Politics & Government

Kansas lawmakers pass bill allowing public employees to carry concealed guns

Public employees would be allowed to carry concealed guns under a bill passed by the Kansas Senate.
Public employees would be allowed to carry concealed guns under a bill passed by the Kansas Senate. File photo

Kansas public employees will be able to carry concealed firearms on the job if Gov. Sam Brownback signs a bill approved Sunday night by the Legislature.

The bill passed the Senate 32-6 and a few hours later sailed through the House 93-27 after a five-minute debate.

HB 2502 bundles most of the Legislature’s gun-related legislation for the session.

When House Speaker Ray Merrick, R-Stilwell, banged his gavel during the House debate, the bill’s carrier, Rep. Jan Pauls, R-Hutchinson, joked that perhaps gunfire would be more appropriate

The bill says public employers, such as cities and counties, cannot forbid employees from carrying concealed weapons while on duty. Public employers should not have the power to endanger their employees by restricting them from carrying a firearm for protection, Sen. Forrest Knox, R-Altoona, said during the Senate debate.

Current law allows public employees to carry concealed firearms at work. This bill will allow them to continue to carry those weapons when they travel into the community in their duties.

That means a city code inspector can come to your home carrying a concealed weapon, Rep. Annie Tietze, D-Topeka, warned during the House debate. The only way to prevent a municipal employee carrying a gun from coming onto your property would be to post a “no gun” sign similar to the one that many businesses in Kansas have posted.

She called this unpractical and dangerous.

The bill exempts school districts from this requirement, but it has other requirements for them.

School districts could not prevent organizations from holding activities on school property “solely because the activities involve the possession and use of air guns.”

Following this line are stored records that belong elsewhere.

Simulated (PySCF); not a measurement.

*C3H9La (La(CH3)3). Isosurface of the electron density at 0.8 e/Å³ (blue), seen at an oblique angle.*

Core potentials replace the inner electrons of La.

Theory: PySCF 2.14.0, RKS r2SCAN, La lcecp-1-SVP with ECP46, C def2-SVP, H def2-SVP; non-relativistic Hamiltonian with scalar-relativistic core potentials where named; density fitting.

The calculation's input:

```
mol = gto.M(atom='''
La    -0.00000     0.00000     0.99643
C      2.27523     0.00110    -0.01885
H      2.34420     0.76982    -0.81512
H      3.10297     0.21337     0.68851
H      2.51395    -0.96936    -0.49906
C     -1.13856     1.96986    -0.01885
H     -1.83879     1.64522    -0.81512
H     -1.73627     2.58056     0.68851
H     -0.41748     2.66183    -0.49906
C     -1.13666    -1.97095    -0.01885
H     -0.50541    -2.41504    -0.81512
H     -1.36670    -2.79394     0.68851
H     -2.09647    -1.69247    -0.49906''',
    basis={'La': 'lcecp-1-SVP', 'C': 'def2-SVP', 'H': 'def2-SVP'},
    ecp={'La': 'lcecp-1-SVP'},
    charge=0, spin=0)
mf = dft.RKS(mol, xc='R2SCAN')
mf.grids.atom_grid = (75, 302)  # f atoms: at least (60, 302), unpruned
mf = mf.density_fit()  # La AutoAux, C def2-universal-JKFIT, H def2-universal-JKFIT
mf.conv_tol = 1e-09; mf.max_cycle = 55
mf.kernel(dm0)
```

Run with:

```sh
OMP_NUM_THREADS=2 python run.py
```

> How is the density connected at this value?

The legislation stems from a controversy in the Derby school district. The Derby BB Club had used Oaklawn Elementary School’s campus for shooting clubs for 30 years. Last year, the district’s school board cited safety concerns in voting 4-3 against allowing the group to continue using the campus.

The bill will require school districts to open their campuses to air gun clubs. It prevents them from adopting policies to prohibit students bringing air guns to school property if they are participating in a club’s activities.